| Due at varying times | CS 6751 - Human-Computer Interaction | Winter 1999 |
Each project group will be graded as a team, that is, each person receives the same grade. I will poll team members, however, to make sure that all members are contributing. Lack of participation may precipitate an individual reduction of grade. Within the team, you must negotiate on how much and what each person will contribute. Think carefully about your team members: Where do people live and what hours do they work? Where will you meet? What skills do the different individuals bring to the group (computing, programming, design, evaluation, statistics, etc.)? I would strongly encourage you to form a heterogeneous team full of individuals with varying skills.
In class we will discuss different techniques for acquiring this kind of information. Feel free to utilize the techniques that you feel are most appropriate to the particular task you are examining. Your report and deliverable for this part should deeply examine the problem of study. Who are the potential users? What tasks do they seek to perform? What functionality should the system provide? Basically, you are setting up a set of constraints for your subsequent design. What criteria should be used to judge if your design is a success or not?
More specifically, you should develop the following items in this part, and you should communicate them through your report:
In this part of the project you only need to provide mock-ups, storyboards, and sketches of your interface designs. That is, you should provide pencil-and-paper or electronic images of the interface at various stages; You do not need to build a working prototype. Your design sketches should be sufficiently detailed for a potential user to provide useful feedback about the design, however. Along with your design mock-ups, you should provide a brief narrative walk-through of how the system will work. Perhaps most importantly, you should also include your justifications for why design decisions were made, and what you consider to be the realtive strengths and weaknesses of your different designs.
Accompanying your designs should be a set of usability specifications for the system. What are your objectives through the design? For example, if you are working on a calendar manager, you might specify time limits in which you expect a user to be able to schedule or modify an appointment, or a maximum number of errors that you expect to occur. Basically, you should list a set of criteria by which your interface can be evaluated.
Finally, this part of the project should include an initial evaluation plan for the system. Suppose that your interface is implemented through a prototype. What kinds of benchmark tasks would you have users perform to help evaluate the interface? What kind of subjective questionnaire would you deploy to have a user critique the interface? You will need to actually carry out some of this evaluation in part 3, so you should do your best to set it up now.

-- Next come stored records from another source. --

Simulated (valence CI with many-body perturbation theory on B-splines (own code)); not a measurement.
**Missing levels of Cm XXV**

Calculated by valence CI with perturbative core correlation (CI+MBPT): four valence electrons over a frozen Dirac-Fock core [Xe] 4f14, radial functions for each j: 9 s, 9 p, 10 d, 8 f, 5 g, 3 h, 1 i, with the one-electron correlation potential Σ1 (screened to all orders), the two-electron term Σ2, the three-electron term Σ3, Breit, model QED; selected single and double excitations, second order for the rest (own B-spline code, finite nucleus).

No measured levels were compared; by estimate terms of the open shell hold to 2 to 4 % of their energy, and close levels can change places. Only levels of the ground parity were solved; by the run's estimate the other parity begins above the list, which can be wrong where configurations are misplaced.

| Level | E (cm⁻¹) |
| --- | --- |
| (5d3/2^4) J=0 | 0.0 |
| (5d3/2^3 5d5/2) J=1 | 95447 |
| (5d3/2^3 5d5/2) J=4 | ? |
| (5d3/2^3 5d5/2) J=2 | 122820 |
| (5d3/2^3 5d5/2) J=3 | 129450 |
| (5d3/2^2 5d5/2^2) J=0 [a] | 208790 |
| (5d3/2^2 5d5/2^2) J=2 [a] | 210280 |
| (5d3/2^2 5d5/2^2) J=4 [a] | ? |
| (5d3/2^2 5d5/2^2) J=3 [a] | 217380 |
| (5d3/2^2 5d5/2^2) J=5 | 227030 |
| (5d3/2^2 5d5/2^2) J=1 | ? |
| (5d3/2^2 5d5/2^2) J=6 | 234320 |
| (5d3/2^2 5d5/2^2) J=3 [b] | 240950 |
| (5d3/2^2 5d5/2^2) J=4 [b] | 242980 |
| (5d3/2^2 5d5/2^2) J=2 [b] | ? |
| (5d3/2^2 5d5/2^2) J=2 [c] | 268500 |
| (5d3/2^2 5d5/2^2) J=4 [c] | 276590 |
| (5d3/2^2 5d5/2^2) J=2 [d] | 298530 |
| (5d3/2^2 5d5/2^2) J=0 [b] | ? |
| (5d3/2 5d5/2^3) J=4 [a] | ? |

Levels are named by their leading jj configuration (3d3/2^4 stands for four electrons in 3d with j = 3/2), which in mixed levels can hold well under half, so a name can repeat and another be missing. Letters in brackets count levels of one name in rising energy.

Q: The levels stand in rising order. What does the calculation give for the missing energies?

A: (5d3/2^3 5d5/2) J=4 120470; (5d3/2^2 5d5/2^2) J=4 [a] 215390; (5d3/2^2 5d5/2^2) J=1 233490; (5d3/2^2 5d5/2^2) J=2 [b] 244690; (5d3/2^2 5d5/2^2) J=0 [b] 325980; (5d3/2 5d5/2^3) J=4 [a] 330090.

Your project report should include all the explanatory material mentioned above as well as all the design sketches, drafts, storyboards, etc., that you generated. If some of your sketches are on apper, we will provide you with access to a scanner to scan in these images. Make sure that your report adequately reflects the design process that your group undertook.
We will utilize one full class day as a poster session at the end of this part of the project. Each group will post some of their design ideas on a poster in class. Everyone will then circulate and interact with the designers. The idea here is that each group can use this opportunity to get feedback about their design ideas and to iteratively refine their design as they head into part 3 of the project.
After your prototype is (somewhat) working, you should run a few usability studies of the system on prospective users. These users will probably be your client(s) and maybe other students from class. Your studies should simply be a carrying-out of the usability plan that your put forward in part 2. Give the users a few simple benchmark tasks and have them interact with your interface. Deploy a questionnaire to get their subjective feedback.
Your write-up for this part should include a description of your system prototype. You can include screen dumps to help explain it. Also include a description of the results of your usability studies. What conclusions can you draw from the studies? What aspects of your design "worked" and what failed to meet your specifications? If you had more time to work on the design, what would you now change and improve? Remember, no designer ever gets a system "just right." We will reward teams who honestly and carefully assess their design and who clearly provide a plan for its improvement.